Downtown tours shed light on city’s architectural history

Brenna Buchanan, a student in Kansas University's School of Architecture and Urban Planning, leads a walking tour of downtown Lawrence on Saturday. The guided tours are associated with a KU class on the city's architectural heritage.

Brenna Buchanan, who led a tour of downtown Lawrence on Saturday morning, encouraged participants to examine things closely.

A window, block of stone or doorway could bring Lawrence’s history to light, she said.

“You’ll start to see the little details that tell the story of the building,” Buchanan said as the group wound its way through streets and alleys.

Buchanan, a junior in Kansas University’s School of Architecture and Urban Planning, is one of the guides for the new walking tours offered by Downtown Lawrence Inc. The hourlong tours are free throughout June and will cost $5 in July. They are led by KU architecture students and set off at 9 a.m. on Saturdays from the Farmers’ Market near Ninth and New Hampshire streets.

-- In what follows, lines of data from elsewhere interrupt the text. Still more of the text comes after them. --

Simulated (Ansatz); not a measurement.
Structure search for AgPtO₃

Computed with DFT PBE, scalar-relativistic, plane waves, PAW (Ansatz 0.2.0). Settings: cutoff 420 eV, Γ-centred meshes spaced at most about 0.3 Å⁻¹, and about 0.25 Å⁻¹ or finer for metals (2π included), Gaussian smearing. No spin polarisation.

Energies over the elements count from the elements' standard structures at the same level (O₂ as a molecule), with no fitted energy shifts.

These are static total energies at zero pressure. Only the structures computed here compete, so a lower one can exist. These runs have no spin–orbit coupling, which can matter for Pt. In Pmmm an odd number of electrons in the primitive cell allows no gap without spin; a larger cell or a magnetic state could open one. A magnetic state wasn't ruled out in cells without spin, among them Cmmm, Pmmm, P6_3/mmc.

“We have such a fabulous downtown area,” said Jane Pennington, director of Downtown Lawrence Inc. “I think a lot people take it for granted. We are hoping through this to educate people about the history of downtown and to share with them some of the great stories that have taken place down here.”

About 10 people took the tour led by Buchanan on Saturday morning. The KU student pointed out the limestone facade on the side of one building, a type of stone that was quarried in the area and is a common thread among many downtown structures, she said.

She pointed to cornices, doorways and windows, explaining how the structure fit the needs of the building’s owners.

Remnants of the past are everywhere, she explained to and showed the participants.

Buchanan pointed up to one small circle in a piece of stone near the southwestern corner of Ernst and Sons Hardware, 826 Mass. The piece is all that remains on Massachusetts Street of the Patee Theater, which once stood on the site of what is now a walkway on the southern side of Ernst and Sons.

Buchanan and fellow tour guides took a course at KU focusing on the buildings and history of Lawrence. The city is a great place to be an architecture student, she said.

“Lawrence has so much history to it,” she said. “It has very good examples of how the buildings evolved from the 20th century when they were built.”

Eli Jost, a 10-year-old who loves history and architecture, and often takes tours of Old West Lawrence just to marvel at the homes, was among those on the tour Saturday.

“I thought it would be kind of fun to learn about some of the historic buildings down here,” he said. “It was cool.”